To dramatically oversimplify, the local, popular political will for American military intervention anywhere else is based on one of three things. Bravado - America is the best, and it's up to us to make the world a safer place. Justice - Those sons of bitches need to be struck down for the good of everyone else. Greed - We need this stuff, so it's an act of necessity, not violence. At the policy level, a lot of the people with authority have a dangerous love of making "the hard choices"; there's a certain tough guy-ism that a lot of advisors and politicians aspire to, in which they work very hard to justify monstrous human costs by finding a metric that makes it look rational. There's a certain kind of mind that decides propping up a dictator is the morally correct thing to do, and calls it "realism"; they're a lot less vocal and a lot less obnoxious than they were during, say, the Cold War, but the same sort of thinking applies.
I'm a pragmatist at heart, so I agree that on this scale the ends often justify the means, but there's a fair bit of willful ignorance about what the ends actually are; instead what apparently matters is justifying the means already decided on.
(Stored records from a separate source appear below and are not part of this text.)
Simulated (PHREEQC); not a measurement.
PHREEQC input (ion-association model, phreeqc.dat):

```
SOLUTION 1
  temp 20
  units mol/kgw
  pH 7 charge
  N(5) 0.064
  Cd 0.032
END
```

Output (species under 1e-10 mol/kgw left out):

But that is just my tangent about one of the things that is Wrong With America, and shouldn't be taken too seriously. It's never really that simple. The point is, there's no actual political impetus to solve problems in the region - the political will is there for a dramatic overthrow of a villainous tyrant, but most of the voting population isn't motivated by problem-solving. They're motivated by things that make them feel the world is Right. So if we wanted to, I don't know, install a puppet dictator we actually controlled and forced to implement gradual democratic reforms that transition a given nation, it isn't going to happen. It's expensive, it's boring, it's slow, it requires constant attention, and most importantly it feels Wrong - and quite frankly it probably is wrong from a pragmatic point of view, but I do not have the time, energy, or resources to design a workable Middle East policy from the ground up in my spare time for the purpose of making a forum post. So consider it an arbitrary example.
But there is no solution that satisfies the constraints of the real political arrangements we have to deal with, and so sadly we're waffling along with what is the best we can do. And that's probably the most depressing part of it - our fuckups have caused so many problems, but if we ever stopped fucking up it would get so much worse, because it's already too fucked up to let go. We gotta keep sinking these costs, because the alternative is a cost in human lives and rights that we aren't willing to pay.